Playwright hits out over poor reading
Schools are failing to provide contemporary actors with the basic literacy skills needed to sight-read play scripts at rehearsals, a leading playwright has claimed.
Mark Ravenhill, author of Shopping and Fucking and Mother Clap's Molly House, says that young actors struggle to read an unfamiliar play script out loud. "Anyone over 25 can come in and sight-read a play," he told The TES. "But, with younger actors, you have to spend the first week of rehearsals helping them to read the play. They can't just come to a read-through and read it aloud."
Mr Ravenhill's observation was made as he was in the throes of preparing for the premiere of his latest play. Adding Value, which opens at the National Theatre next week, is a monologue about a teacher who decides to rewrite a pupil's coursework.
Mr Ravenhill, 38, believes that the failure to sight-read is not the fault of teachers, but of the system they work in.
He said: "There's a Maoist, perpetual-change culture in education. Every year a new system has to be chucked at schools. I'm sure it has crushed some very good teachers who would otherwise be inspirational."
Many teachers are unsurprised by these complaints. Natasha Pascale, English teacher at Swanlea comprehensive, in east London, said: "If we're reading Shakespeare in class, pupils can find the language hard to get to grips with. They find the pacing difficult, and they don't know when to pause.
"There need to be more sessions where teachers listen to each pupil read.
Rather than focusing on imagery, we should look at language, emphasis and punctuation, and watch film versions of the plays."
These views were echoed by Bethan Marshall, English education lecturer at King's College, London, who criticised the emphasis on literary criticism.
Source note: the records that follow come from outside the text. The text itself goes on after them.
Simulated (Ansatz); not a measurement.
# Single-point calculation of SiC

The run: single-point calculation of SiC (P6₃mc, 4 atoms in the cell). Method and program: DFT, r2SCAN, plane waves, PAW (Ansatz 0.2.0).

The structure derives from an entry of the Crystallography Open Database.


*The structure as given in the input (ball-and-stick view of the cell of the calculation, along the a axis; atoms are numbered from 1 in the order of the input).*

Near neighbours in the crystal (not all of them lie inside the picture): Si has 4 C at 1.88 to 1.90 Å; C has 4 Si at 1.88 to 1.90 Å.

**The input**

"The content of the English curriculum is vast and it has been been swamped with critical terminology. Talking about adjectives and metaphors isn't the same as understanding literature.
"Reading out loud and the more creative side of the curriculum is being stifled by these demands. There is less space for simply enjoying literature."
But, others said that the problem was not solely due to what happens in schools.
Robert Dowling, head of George Dixon international school, in Birmingham, said: "Kids used to read to their parents at home, and their parents would read to them. But in the PlayStation age, an enormous number of parents not only never read aloud to their children, but never even talk to them.
There's a lack of literacy in society."
Mr Ravenhill's play Adding Value was adapted from several hours of interviews with a South African teacher who has worked in tough, inner-city British schools. Mr Ravenhill - who as struggling, unknown playwright briefly taught social studies and drama at a further education college - found that many of his concerns about education were shared by his interviewee.
The monologue is mostly about the unnamed teacher's decision to rewrite his pupils' GCSE coursework. This is a subject Mr Ravenhill has discussed many times with friends who are teachers.
"Everybody is waiting for someone to say the whole thing is a sham," he said. "Parents spend hours doing the coursework, teachers spend all night rewriting it, and the kids aren't learning anything. But no teacher or parent dares not to do it, because then their kid gets lower grades. It's insane, really. The whole thing is based on a lie."
Adding Value forms part of National Headlines, a two-week season of topical monologues. It will be performed on October 12.